Robert Leon Wilkins, Damon W.D. Wright, Venable, LLP, Henry Adam Platt, Shannon Hadley Rutngamlug, Saul Ewing, LLP, Washington, DC, for Defendants.

MEMORANDUM OPINION

JOHN D. BATES, District Judge.

Grant G'Sell, Jordyn G'Sell, and Kristen Hulse allege that while staying at a Washington, D.C. apartment building in June 2009, three men-Michael Carven, Bryan Meuse, and Richard McNeil (“individual defendants)-violently attacked them without provocation. They have brought common law and constitutional claims against these individuals, two of whom they allege to be law enforcement agents. They have also sued the apartment building's owner, the building's management company, and the management company's parent corporation (“building defendants) under a premises liability negligence theory. 1 Currently before the Court is Bryan Meuse's motion to dismiss in part, as well as the building defendants' motion to dismiss. For the reasons detailed below, the Court will grant in part and deny in part Meuse's motion, and will grant the building defendants' motion.

BACKGROUND 2

On June 25, 2009, plaintiffs were staying with Jane Maynard, the G'Sells' mother, at The Jefferson at Capitol Yards, an apartment building in Washington, D.C. Compl. ¶ 25. That evening, plaintiffs saw the individual defendants in the public common area of the apartment building. Compl.

¶ 26. According to them, “Officer Carven was naked, lying on the floor in the entrance of the elevator; Deputy Meuse was straddling Officer Carven engaging in simulated anal intercourse.” Compl. ¶ 27. 3 Plaintiffs contend that the building's video surveillance system captured this event, but that the building's security officer took no action. Compl. ¶¶ 28-29.

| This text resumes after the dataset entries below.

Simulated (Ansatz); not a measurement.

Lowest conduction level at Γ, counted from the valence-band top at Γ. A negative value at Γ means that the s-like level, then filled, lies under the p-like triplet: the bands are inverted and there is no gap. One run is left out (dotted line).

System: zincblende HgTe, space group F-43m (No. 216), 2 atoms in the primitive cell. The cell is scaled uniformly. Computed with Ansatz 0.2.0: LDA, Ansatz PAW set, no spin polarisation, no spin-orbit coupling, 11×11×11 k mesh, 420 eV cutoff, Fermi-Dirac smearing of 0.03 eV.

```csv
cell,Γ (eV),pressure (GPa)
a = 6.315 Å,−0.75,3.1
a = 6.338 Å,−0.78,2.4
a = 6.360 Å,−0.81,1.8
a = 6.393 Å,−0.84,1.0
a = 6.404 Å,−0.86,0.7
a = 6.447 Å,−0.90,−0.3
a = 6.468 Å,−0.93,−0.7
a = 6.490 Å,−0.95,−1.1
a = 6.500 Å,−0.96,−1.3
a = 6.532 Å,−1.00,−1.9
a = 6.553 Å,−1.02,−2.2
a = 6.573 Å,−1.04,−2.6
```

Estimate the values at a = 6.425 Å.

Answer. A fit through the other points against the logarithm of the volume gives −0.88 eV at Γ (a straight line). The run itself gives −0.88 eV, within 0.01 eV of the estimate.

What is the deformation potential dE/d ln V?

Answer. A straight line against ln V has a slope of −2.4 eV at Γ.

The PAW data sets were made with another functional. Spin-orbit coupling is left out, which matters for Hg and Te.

Some hours later, plaintiffs encountered the individual defendants in a common hallway in the apartment building. Compl. ¶ 30. Plaintiffs assert that Carven approached Jordyn G'Sell in a sexually aggressive manner and tried to embrace her; she attempted to retreat. Compl. ¶¶ 31-32. Carven shouted and swore at Jordyn, calling her a “lesbian” and a “dyke,” and “raised his fists as if to ... punch her.” Compl. ¶¶ 33-34. Carven instead hit Hulse in the face, drawing blood. Compl. ¶ 35.

Plaintiffs fled to the elevator, but after they got in Meuse blocked the doorway and prevented the elevator doors from closing. Compl. ¶¶ 36-37. Meuse then entered the elevator, took Grant G'Sell by the neck, and held him off the floor against the elevator wall. Compl. ¶ 38. Jordyn begged Meuse to release her brother, but Meuse refused, and Carven again tried to hit Jordyn. Compl. ¶ ¶ 39-40. Plaintiffs threatened to call the police, but Carven and Meuse laughed and told them it would do no good because they were the police.” Compl. ¶ 41.

Meuse released Grant, but he again blocked the elevator doors. Compl. ¶ 42. He took Grant by the neck once more and again held him against the elevator wall. Compl. ¶ 43. After about 10 minutes, Carven and Meuse allowed the elevator doors to close. Compl. ¶ 44.

Plaintiffs sued Carven, Meuse, and McNeil, alleging assault, sexual assault, battery, intentional infliction of emotional distress (“IIED”), unlawful imprisonment, and liability under 42 U.S.C. § 1983. They also sued security officer Doe; 70 Eye Street L.L.C., the building's owner; and JPI Management Services, L.P., the building's management company. 4 Against these latter entities they have alleged a negligence claim for premises liability. The building defendants have moved to dismiss the premises liability claim, and Meuse has moved to dismiss the IIED, unlawful imprisonment, and § 1983 claims against him.

STANDARD OF REVIEW

All that the Federal Rules of Civil Procedure require of a complaint is that it contain ‘a short and plain statement of the claim showing that the pleader is entitled to relief,’ in order to ‘give the defendant fair notice of what the ... claim is and the grounds upon which it rests.’ Bell Atl. Corp. v. Twombly, 550 U.S. 544, 555, 127 S.Ct. 1955, 167 L.Ed.2d 929 (2007) (quoting Conley v. Gibson, 355 U.S. 41, 47, 78 S.Ct. 99, 2 L.Ed.2d 80 (1957)); accord Erickson v. Pardus, 551 U.S. 89, 93, 127 S.Ct. 2197, 167 L.Ed.2d 1081 (2007) (per curiam). Although “detailed factual allegations” are not necessary to withstand a Rule 12(b)(6) motion to dismiss, to provide the “grounds” of “entitle[ment] to relief,” a plaintiff must furnish “more than labels and conclusions” or “a formulaic recitation of the elements of a cause of action.” Twombly, 550 U.S. at 555-56, 127 S.Ct. 1955. “To survive a motion to dismiss, a complaint must contain sufficient factual matter, accepted as true, to ‘state a claim to relief that is plausible in its face.’ Ashcroft v. Iqbal, --- U.S. ----, 129 S.Ct. 1937, 1949, 173 L.Ed.2d 868 (2009) (quoting Twombly, 550 U.S. at 570, 127 S.Ct. 1955); accord Atherton v. Dist. of Columbia Office of the Mayor, 567 F.3d 672, 681 (D.C.Cir.2009). A claim to relief is plausible on its face “when the plaintiff pleads factual content that allows the court to draw the reasonable inference that the defendant is liable for the misconduct alleged.” Iqbal, 129 S.Ct. at 1949. This amounts to a “two-pronged approach,” under which a court first identifies the factual allegations entitled to an assumption of truth and then determines “whether they plausibly give rise to an entitlement to relief.” Id. at 1950-51.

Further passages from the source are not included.